Each statement will contain a tear-off form that may be used for
future Plan transactions.

THE ADMINISTRATOR.  The Company acts as agent for participants in the
Plan and administers the Plan.  You may contact the Administrator at:

               Northwestern Corporation
               Shareholder Services
               600 Market Street West
               Huron, South Dakota  57350-1500
               Telephone:  605-353-7603, 7604
               Toll Free:  1-800-677-6716
               Fax:  605-353-7631
               E-mail:  [email protected]
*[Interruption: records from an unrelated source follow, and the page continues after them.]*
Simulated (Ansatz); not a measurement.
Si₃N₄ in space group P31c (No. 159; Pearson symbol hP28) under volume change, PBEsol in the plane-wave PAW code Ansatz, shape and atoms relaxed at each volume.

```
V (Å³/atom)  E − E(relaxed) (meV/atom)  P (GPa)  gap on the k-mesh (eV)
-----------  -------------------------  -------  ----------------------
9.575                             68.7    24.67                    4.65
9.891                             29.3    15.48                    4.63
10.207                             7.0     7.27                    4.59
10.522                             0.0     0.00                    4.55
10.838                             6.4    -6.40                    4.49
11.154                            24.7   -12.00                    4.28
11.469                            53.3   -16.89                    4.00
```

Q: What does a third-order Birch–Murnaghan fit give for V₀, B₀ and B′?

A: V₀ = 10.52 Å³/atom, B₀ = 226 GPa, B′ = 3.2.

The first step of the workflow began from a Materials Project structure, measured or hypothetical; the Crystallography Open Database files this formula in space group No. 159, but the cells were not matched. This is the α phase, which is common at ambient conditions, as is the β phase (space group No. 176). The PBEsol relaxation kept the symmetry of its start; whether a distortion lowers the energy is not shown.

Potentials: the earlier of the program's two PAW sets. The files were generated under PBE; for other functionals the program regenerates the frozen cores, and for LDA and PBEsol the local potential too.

                             NORTHWESTERN

     The Company is a nationwide diversified energy,
telecommunications and related services provider.  It generates and
distributes electric energy to approximately 56,000 customers in
eastern South Dakota.  The Company also purchases, distributes, sells,
and transports natural gas to approximately 79,000 customers in
central Nebraska and eastern South Dakota.  The Company, through its
majority-owned subsidiaries, also owns approximately 35% of Cornerstone
Propane Partners, L.P., a publicly traded master limited partnership
for which a subsidiary of the Company serves as managing general
partner.  Cornerstone serves more than 380,000 propane customers in 26
states.  The Company is also engaged in certain non-energy
manufacturing industries and owns companies engaged in heating,
ventilation and air conditioning and telecommunications services.  The

<PAGE>  7


Company was incorporated under the laws of the State of Delaware in
1923.  The Company has its principal office at 33 Third Street SE,
Huron, South Dakota 57350-1318.  Its telephone number is (605) 352-
8411.

<PAGE>  8


                         DIVIDEND REINVESTMENT
                    AND DIRECT STOCK PURCHASE PLAN

     The Company's Dividend Reinvestment and Direct Stock Purchase
Plan consists in its entirety of the following questions and answers. 
The use of singular and masculine words in the Plan is for practical
purposes only and should be deemed to include the plural and feminine,
respectively, unless the context plainly indicates a distinction.

INTRODUCTION

                                Purpose

1.   What is the purpose of the Plan?

     The purpose of the Plan is to provide interested new investors
and holders of record of Common Stock with a simple and convenient
method of investing in the Company, through both new cash investments
in Common Stock and reinvestment of cash dividends in additional
shares of Common Stock, without the cost associated with normal
brokerage transactions.

Advantages

2.   What advantages do I have if I participate in the Plan?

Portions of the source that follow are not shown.